Two Large Election Donors Stay Out of Debate

Two of Cambodia’s largest election donors declined this week to be drawn into the debate over the best way to reform the National Election Committee.

Opposition party leader Sam Rainsy wrote letters to European Union and UN Development Fund representatives here, asking them to “clarify” which of the numerous reform proposals they sup­port.

National Assembly President Prince Norodom Ranariddh has promised to open discussions on a bill to change the NEC later this month, in time to put the new body in place for next year’s plan­ned national elections. The CPP has argued the Ministry of In­terior ought to select candidates for the committee and have the As­­sembly ratify them.

Asked for response to Sam Rainsy’s letter, European Com­mission Charge d’Affairs Aldo Dell’Ariccia said his agency would stay out of the debate.

“This is an internal matter of Cambodia. It should not be influenced by outsiders. This issue re­mains an issue for Cambodian politics and civil society,” he said.

While Dell’Ariccia said the EU’s role is solely “technical ad­vice,” Com­mittee for Free and Fair Elections Director Koul Panha said donors’ support is often “man­ipulative” and presents a false front of “free and fair elections.”

“They’re not trying to build stakeholder input,” Koul Panha said.

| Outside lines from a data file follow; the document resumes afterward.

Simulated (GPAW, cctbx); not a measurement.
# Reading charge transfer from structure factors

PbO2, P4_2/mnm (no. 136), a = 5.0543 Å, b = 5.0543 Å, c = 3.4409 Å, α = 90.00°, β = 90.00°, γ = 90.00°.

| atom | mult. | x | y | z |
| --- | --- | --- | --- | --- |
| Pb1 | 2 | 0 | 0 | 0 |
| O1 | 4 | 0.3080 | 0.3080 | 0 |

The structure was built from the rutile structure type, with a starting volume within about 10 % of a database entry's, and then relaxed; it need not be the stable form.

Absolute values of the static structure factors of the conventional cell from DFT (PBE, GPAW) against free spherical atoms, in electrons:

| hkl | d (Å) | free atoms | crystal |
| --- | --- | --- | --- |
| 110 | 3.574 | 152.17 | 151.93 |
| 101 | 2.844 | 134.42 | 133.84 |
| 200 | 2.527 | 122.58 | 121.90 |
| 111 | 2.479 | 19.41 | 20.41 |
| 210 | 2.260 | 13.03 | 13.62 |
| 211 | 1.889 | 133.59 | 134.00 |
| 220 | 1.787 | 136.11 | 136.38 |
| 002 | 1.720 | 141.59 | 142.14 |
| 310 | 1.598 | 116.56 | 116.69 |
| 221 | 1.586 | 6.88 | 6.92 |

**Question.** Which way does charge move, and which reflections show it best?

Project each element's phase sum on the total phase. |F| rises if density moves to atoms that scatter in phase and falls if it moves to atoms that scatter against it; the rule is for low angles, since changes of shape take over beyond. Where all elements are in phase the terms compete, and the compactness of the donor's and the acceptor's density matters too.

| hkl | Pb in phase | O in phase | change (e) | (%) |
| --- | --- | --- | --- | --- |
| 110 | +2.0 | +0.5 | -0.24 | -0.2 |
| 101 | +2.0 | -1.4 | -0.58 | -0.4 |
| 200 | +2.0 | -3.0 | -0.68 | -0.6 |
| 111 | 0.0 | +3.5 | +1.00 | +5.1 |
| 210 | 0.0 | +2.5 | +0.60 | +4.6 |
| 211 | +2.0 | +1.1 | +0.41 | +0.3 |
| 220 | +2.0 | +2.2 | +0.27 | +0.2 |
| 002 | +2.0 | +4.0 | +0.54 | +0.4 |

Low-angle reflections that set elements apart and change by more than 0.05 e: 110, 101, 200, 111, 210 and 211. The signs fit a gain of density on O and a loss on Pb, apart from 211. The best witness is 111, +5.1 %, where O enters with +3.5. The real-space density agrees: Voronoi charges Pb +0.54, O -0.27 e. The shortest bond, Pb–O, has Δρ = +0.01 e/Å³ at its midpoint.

Some critics have said donors’ fear of conditional aid—and accusations of neo-colonialism which those conditions sometimes bring—have frozen international donors into inaction in the face of what many see as corruption.

“We all saw the last CG [don­ors’] meeting. Do we have any really serious pressure on the gov­ernment? I believe perhaps they’re ignorant of the situation here,” opposition party lawmaker Son Chhay said.

UNDP spokesman Jonathan Burroughs refused to comment this week either on Sam Rainsy’s letter or on reforming the NEC.